Mother’s Day. My relationship to this day has been a complicated one for most of my life. Until more recently actually, I did not celebrate this day at all. Since my mom died when I was nine, this day has really been nothing but painful for most of my years. So much so that I just decided to forget all about it in my twenties and avoid going out in public completely until it was over. Beause for me, it wasn’t Mother’s Day, it was Grief Day. One of many Grief Day holidays throughout the year.
It’s safe to say I’ve always had an understandable disdain for this and any other holiday that calls attention to what is missing for me. Nothing quite as horrific as being the kid at school who doesn’t have a mom to make a card for or invite to a special Mother’s Day event.
My relationship to this day has changed a lot in the past ten years… I met Drew, and in the years we spent together as well as the years after he died, I’ve continued to get closer to his mom. Suddenly, after he died, we found ourselves in a unique place. A mother without her child, and a child without her mother. Suddenly, we found solace in each other, and an understanding of our different but equally deep losses. To this day, even halfway across the country, we remain close and a part of each other. She gave me a reason to appreciate this holiday in a way I hadn’t been able to before. She was the first person to help me see that this day isn’t only hard for me…

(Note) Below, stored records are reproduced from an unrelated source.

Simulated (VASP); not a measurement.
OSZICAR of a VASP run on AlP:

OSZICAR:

Fast forward a few more years, and this day has another meaning for me. Meaning that I’d never expected to have. Meeting Mike, and his daughter. Because now there is this little girl in my world who doesn’t have her mom here either… and my being here means that she has another mom in her world to celebrate on this day. It means I get to take her to a movie or for fancy pedicures, just the two of us, and give her joyful memories of feeling special and loved on this day. Memories that are so much more positive than the ones I grew up with. It means that Mike gets to see his daughter having a positive experience of this day instead of a painful reminder of what isn’t.
It’s all the losses in our lives that have taught me to see more about this day. To see with broader perspective and a bigger heart. It isn’t only hard for daughters without mothers. It’s hard for moms without their children. It’s hard for moms without their husband. It’s hard for dad’s without their wife. It’s hard for widowed people who didn’t get to have children yet. It’s hard for entire families who can feel the absence of someone important. It’s hard for so many more people than just me. Ultimately, losing Drew is what showed me that. And ultimately, over time, a complex new version of this day has unfolded that isn’t just about who’s missing, but also about who is still here.
Sometimes it’s hard to see that way when we are in our own pain and loss. For many years I’ve seen nothing but my own pain about this day. And still, the week leading up to it, I do tend to feel my own pain more heavily. There is almost always a day that week where I just want to fast forward through it all. But I’m finding it helps to spend at least part of this day focused on appreciating others who I know have a complex relationship with Mother’s Day too. So if that’s you, which I’m certain many of you have your own complex relationship with this day, I’m sending you my love. I’m honoring your pain. And I’m hoping amidst the pain, there is also some sweetness. At the same time, I wish you – and I – didn’t have all this pain. I wish we could embrace days like this without all this complexity. But here we are, and wherever that is, today I am going to honor it the best I can.